How to Delete Hidden Apps on iPhone: What You Need to Know
If you've ever scrolled through your iPhone looking for an app you know you downloaded — only to find nothing — you're not alone. iPhones have several layers where apps can disappear from plain sight without actually being deleted. Understanding how they hide, and how to fully remove them, requires knowing a few distinct areas of iOS.
Why Apps "Disappear" on iPhone
Before diving into deletion, it helps to understand what "hidden" actually means on iOS. Apps don't simply vanish — they end up in one of several places:
- Moved off the Home Screen into the App Library (iOS 14 and later)
- Hidden from the Home Screen intentionally via a long-press menu
- Restricted by Screen Time settings, making them invisible
- Offloaded automatically by iOS to save storage, leaving only the icon
Each of these requires a different approach to locate and delete.
Method 1: Find and Delete Apps Hidden in the App Library
Since iOS 14, every app installed on your iPhone lives in the App Library — even if it's been removed from your Home Screen. This is often the first place to check.
To access it:
- Swipe all the way left past your last Home Screen page
- You'll land on the App Library, organized by category
- Tap the search bar at the top and type the app's name
To delete from the App Library:
- Long-press the app icon
- Tap Delete App
- Confirm deletion
This removes the app entirely — not just from the Home Screen, but from the device.
Method 2: Search for Apps Using Spotlight
If you can't find an app visually, Spotlight Search is a reliable way to surface it regardless of where it's hiding.
- Swipe down from the middle of any Home Screen
- Type the app name in the search bar
- When it appears in results, long-press the icon
- Tap Delete App if the option is available, or tap to open it first
This works even for apps tucked inside folders or hidden pages.
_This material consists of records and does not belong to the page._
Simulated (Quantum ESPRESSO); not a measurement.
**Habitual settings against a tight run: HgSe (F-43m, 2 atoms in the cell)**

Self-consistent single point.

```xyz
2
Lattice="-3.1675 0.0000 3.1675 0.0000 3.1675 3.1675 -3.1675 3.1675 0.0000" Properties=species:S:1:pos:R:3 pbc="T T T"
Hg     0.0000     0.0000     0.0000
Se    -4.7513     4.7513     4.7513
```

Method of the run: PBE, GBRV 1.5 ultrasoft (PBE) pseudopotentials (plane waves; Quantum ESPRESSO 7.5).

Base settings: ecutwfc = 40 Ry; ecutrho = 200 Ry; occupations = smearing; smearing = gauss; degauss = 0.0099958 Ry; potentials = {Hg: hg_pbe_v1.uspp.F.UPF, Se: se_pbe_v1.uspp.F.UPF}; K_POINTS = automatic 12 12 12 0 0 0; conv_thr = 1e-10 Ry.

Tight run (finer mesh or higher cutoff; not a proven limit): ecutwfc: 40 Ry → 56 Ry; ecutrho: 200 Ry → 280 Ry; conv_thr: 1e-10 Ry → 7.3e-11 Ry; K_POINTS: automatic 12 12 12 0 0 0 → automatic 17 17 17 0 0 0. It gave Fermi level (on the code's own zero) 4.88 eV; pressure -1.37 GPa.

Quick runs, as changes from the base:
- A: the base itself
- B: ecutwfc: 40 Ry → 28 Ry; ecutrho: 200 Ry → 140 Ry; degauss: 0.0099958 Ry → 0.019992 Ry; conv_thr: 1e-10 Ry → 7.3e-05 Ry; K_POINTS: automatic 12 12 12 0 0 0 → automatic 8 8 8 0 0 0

Method 3: Reveal Pages Hidden from the Home Screen
iOS allows entire Home Screen pages to be hidden. If you've done this (or someone else has), apps on those pages won't appear in your normal swipe-through view.
To reveal hidden pages:
- Long-press an empty area of the Home Screen until icons jiggle
- Tap the row of dots at the bottom of the screen
- You'll see all your Home Screen pages — any with a dimmed circle are hidden
- Tap the circle beneath a page to make it visible again
Once visible, you can delete any app the usual way: long-press the icon, tap Remove App, then Delete App.
Method 4: Check Screen Time Restrictions 📱
If an app seems completely gone — not showing in search, not in the App Library — Screen Time restrictions may be hiding it entirely. This is common on family-managed devices or phones with content restrictions turned on.
To check:
- Go to Settings → Screen Time
- Tap Content & Privacy Restrictions
- Select Allowed Apps
- Make sure the relevant app category is toggled on
If an app's category was turned off, re-enabling it will make the app reappear — then you can delete it normally.
Note: If Screen Time is managed by a Family Sharing organizer, you'll need that person to adjust or remove restrictions from their device.
Method 5: Delete Offloaded Apps
iOS can offload unused apps automatically when storage is low. The app icon remains on your Home Screen with a small cloud symbol, but the app data has been removed. This isn't the same as deletion — the app can be reinstalled just by tapping.
To fully delete an offloaded app:
Option A — From the Home Screen:
- Long-press the icon (which shows the cloud/download symbol)
- Tap Delete App
Option B — From Settings:
- Go to Settings → General → iPhone Storage
- Scroll through the list to find the app
- Tap it, then tap Delete App
The Settings route is especially useful for finding apps that don't have visible icons anywhere.
Method 6: Delete Apps Purchased Under a Different Apple ID
Apps tied to a different Apple ID (a previous account, a family member's account, or a business account) can sometimes resist deletion or reinstall themselves. In this case:
- The app can still be manually deleted using any of the above methods
- It won't reappear unless that Apple ID re-downloads it
- If you're on a managed device (work or school MDM profile), an IT administrator may have installed the app and could be the only one who can remove it
A Quick Reference: Where Hidden Apps End Up
| Situation | Where to Look | How to Delete |
|---|---|---|
| Removed from Home Screen | App Library | Long-press → Delete App |
| Hidden Home Screen page | Home Screen page manager | Unhide page, then delete |
| Screen Time restriction | Settings → Screen Time | Disable restriction, then delete |
| Offloaded by iOS | Home Screen (cloud icon) or Settings → Storage | Long-press or Settings → Delete App |
| Not visible anywhere | Spotlight Search | Long-press from results → Delete App |
The Variables That Change Your Experience 🔍
Not every iPhone user will follow the same path through these steps, because several factors shape what you'll find:
- iOS version: The App Library only exists on iOS 14 and later. Older versions don't separate Home Screen visibility from installation status.
- Device management: MDM-enrolled devices (corporate or school iPhones) have app controls that override standard user permissions.
- Family Sharing setup: Screen Time managed by a parent or organizer locks out direct changes.
- Apple ID history: Apps tied to previous accounts behave differently than apps on your active account.
- Storage behavior settings: Whether iOS offloads apps automatically depends on your settings under Settings → App Store → Offload Unused Apps.
What looks like a "hidden" app on one setup might be something entirely different on another — an offloaded app, a restricted app, or an MDM-installed app each requires a distinct resolution path. Which one applies to your situation depends entirely on how your iPhone is configured and managed.